The Penguin Plays Rough Book of Short Stories
March 23rd 2011
Photo by Lucy Parakhina.
When Penguin Plays Rough was kicked out of its Newtown home last year, the future of the rambunctious live fiction night looked grim. A new location was luckily found in a cavernous Twin-Peaksian St Peters warehouse, but the threat of losing the event triggered a desire to immortalise the Penguin spirit. We talked to founder Pip Smith about The Penguin Plays Rough Book of Short Stories, and capturing the unpredictable live energy of the event on 100% recycled, lovingly assembled paper.
What inspired the decision to turn a short story night into a hard cover anthology?
We got evicted and I didn't want this thing that had been created by so many people to vanish into thin air. I realised that as renters our longevity was always subject to the whims of our landlords or real estate agents, so I applied for the Write In Your Face grant (an initiative of the Australia Council, and Express Media in Melbourne), and thought that if PPR died from homelessness, at least there would be some kind of record of the nights. And we got it!
What can readers expect to find within its covers?
23 stories, by "writers", comedians, musicians, artists, and a variety of other peope who know how to hold a pen and tell a good (invariably strange or funny) story. We've got stories by PPR veteran Luke Carman, 2004 SOYA award winner Felicity Castagna, comedian Nick Sun, theatre-makers Eddie Sharp and Kenzie Larsen, comedian/ theatre-maker Claudia O'Doherty, comedian DeAnne Smith, writer Sam Twyford Moore, musician Aidan Roberts (Belles Will Ring, The Maple Trail), and others! Also you can expect to find each story lovingly illustrated by a variety of different artists.
Judging by the PPR Facebook and WordPress, the anthology being released is more than a humble collection of short stories. Can you give a run-down of what else is included in the purchase?
If you're one of the first 300 to by the book, it'll come with a dustjacket that folds out to be an A2 illustration of all the stories together in one place. Also, the book will come with a download code, so that you can hear the book as a series of MP3s, or so you can download the book as an app for iPhone or iPad. The book also comes with a hard cover and is printed on recycled paper.
Releasing it with such a comprehensive package seems awfully generous. Why not stop with just a book?

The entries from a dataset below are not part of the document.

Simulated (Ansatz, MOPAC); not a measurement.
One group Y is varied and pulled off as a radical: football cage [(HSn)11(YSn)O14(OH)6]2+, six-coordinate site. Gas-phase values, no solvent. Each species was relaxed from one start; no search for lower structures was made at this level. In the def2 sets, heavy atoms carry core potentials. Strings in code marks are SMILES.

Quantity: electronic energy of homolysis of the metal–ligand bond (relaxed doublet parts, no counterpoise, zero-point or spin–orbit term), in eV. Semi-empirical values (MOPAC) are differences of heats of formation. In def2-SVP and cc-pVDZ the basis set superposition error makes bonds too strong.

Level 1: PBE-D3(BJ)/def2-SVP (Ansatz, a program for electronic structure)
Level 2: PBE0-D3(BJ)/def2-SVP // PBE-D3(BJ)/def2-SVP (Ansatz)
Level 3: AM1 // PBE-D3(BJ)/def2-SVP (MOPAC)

With electronic publishing being as accessible and affordable as it is, you have to have a damn good reason to pump another disposable object out into the world. Large publishing houses have to print on shoestring budgets, because they have such huge overheads, but as an independent publisher, and with the support of the Australia Council, we're not backed into the corner in the same way; we can afford to care a little bit more about the actual, physical product we're making. Having good stories isn't enough – you can publish good stories on a blog. These days a book needs to be worth keeping; it needs to be durable, ethical and beautiful. But it also needs to be portable and versatile. Basically we stole the idea of printing a book with a download code from the Fleet Foxes vinyl, which was a beautiful object with incredible artwork, but the record company knew that while a vinyl is beautiful, it's no longer practical, so they released it with an MP3 download code, too.